Corporate Strategy And The Speed Of The Supply Chain

April 24th, 2007

One of the best business speakers I have ever heard present is Mike McBreen, formerly of Nike and now with Furniture Brands International based in St. Louis. I was fortunate to be invited to a lunch on campus where Mike spoke to us about himself and his work at Nike, and we could ask him questions. A very humble man you could not help but like and respect. Mike also spoke at our winter undergraduate Orfalea College of Business graduation ceremony and did a great job.

One of his points during that lunch that resonated with me and still sticks in my mind … successful corporate strategy, at least in his industry, is becoming more and more tied to the supply chain and how quickly and efficiently goods can be moved from creation to the customer.

As one of his examples, he indicated that the retail “shelf life” of a T-shirt is/was about 33 days. Yet, it takes 28 days just to ship a shirt from a port in China to Nike’s intake facility on the US East Coast. Thus, if consumer taste takes a big swing while the ship carrying your T-shirt is going through the Panama Canal, you are not in a terribly enviable position. Future victory, then, at least for those in the T-shirt or other textile sales business, may hinge more and more on who can cut that 28 days down to, for example, 10 days — and Mike talked about how he is seeing some T-shirt production starting to move back to the US from abroad.

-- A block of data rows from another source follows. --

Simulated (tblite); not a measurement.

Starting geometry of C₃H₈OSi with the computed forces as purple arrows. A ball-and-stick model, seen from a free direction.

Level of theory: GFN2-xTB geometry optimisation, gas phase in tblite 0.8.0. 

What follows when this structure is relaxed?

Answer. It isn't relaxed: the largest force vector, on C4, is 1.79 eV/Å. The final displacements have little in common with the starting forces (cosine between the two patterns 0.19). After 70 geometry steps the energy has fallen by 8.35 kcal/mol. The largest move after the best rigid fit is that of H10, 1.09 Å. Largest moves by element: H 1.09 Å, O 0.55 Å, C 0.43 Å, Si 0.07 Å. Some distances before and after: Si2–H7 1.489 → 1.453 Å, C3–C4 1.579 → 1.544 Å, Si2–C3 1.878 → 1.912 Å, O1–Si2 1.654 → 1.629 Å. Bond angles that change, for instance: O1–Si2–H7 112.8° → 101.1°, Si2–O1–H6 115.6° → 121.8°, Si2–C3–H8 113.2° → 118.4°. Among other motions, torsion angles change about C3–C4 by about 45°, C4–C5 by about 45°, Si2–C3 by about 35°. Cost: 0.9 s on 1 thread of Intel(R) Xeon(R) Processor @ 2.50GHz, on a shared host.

If so, does this make one of the books that a number of you read to help prepare you for the China trip, The Travels of a T-Shirt in the Global Economy, outdated? Just a thought.

Man, the world of business changes at light speed and that is one of the things I love about it. I hope you do too. No day is the same or boring in business.

For more information on the supply chain issue, check out MIT’s Center for Transportation and Logistics web site, where the techies there go nuts over this supply chain stuff.

This issue also relates to the Port (or a similar one) we may possibly visit in China (depends on our ultimate travel plan and details).

Professor Carr March 13, 2008 addendum: See this related post I just made, Gone Baby, Gone … Even From Mexico.

Entry Filed under: Shanghai, China, Misc.

4 Comments Add your own

  • 1. Andrea Muntzel  |  December 22nd, 2008 at 11:09 am

    There have been several articles that discuss manufacturing moving back to the United States for one reason or another. I’m skeptical. Like the “Gone, Baby, Gone…Even from Mexico” post, labor costs and manufacturing costs in the United States are too high to make up for any cost savings achieved by—well—anything. I can see how the supply chain issue is important but I don’t see it changing anything. Really, moving production to the United States would solve the issue of getting the products to the customers while causing another problem in getting supplies (which would likely still come from China) to the manufacturing facilities. The one-product towns in China have important economies of scale and seem to be an excellent way to manage the supply chain and keep supplies in a localized area.

    Increased attention to supply chain management has another important implication for us as MBA students; when the job market is lacking vigor, skills in supply chain management could give us a competitive advantage. I’ve already ordered the book Travels of a T-Shirt in The Global Economy for my spring book review so I can learn a little more about this subject. If my synopsis is correct, the ports in China should be very busy.

  • 2. Morgan O'Hara  |  December 22nd, 2008 at 11:28 pm

    Doh! (That was a Homer Simpson doh) And I doh because just the other week in Toastmasters, Dr. Olsen gave a speech on how to speed the supply chain. My excuse for not remembering much of what was said – one, it was 6:30 in the morning, and two, he gave a demonstration, and I was one of the cogs on the supply chain, and I had to focus on passing out boxes.

    Poor excuses, I know. But I’m going to gracefully pass this onto Dr. Olsen and see if he won’t shed some light on supply chain efficiency.

  • 3. Eric Olsen  |  January 2nd, 2009 at 2:04 pm

    Morgan is referring to a little “push versus pull” demonstration that I do with classes to demonstrate the relationship between inventory and time. There is even a law that governs the relationship. It is called, “Little’s Law”. It states that the total cycle time for a supply chain is equal to the inventory divided by the ship rate. For example, for a supply chain needs to consistently deliver (ship) 1000 shirts a day and the travel time from China is 28 days, then the supply chain has to have 28,000 t-shirts in transit (inventory). Moreover, it gets worse. Because inventory does not instantaneously appear and get sold, a shipment of 28,000 t-shirts needs to be supported with stockpile of t-shirts on each side of the Pacific. If the manufactures make t-shirts at a rate of 1000 per day and they are sold at a rate of 1000 per day, then the average stockpile on each end is one half the shipment volume or 14,000 t-shirts. The net result is that you need 56,000 t-shirts in supply chain inventory to support a customer demand of 1000 t-shirts a day. This is not good if the shelf life is only “33 days” and you have 56 days of inventory in your supply chain. It also begs the quest ion of who would risk 56,000 t-shirt dollars of capital to run this supply chain? No wonder some companies are figuring out ways to bring manufacturing back to the US!

  • 4. Chris Carr  |  January 2nd, 2009 at 8:36 pm

    Good points. Thanks for check in, Eric.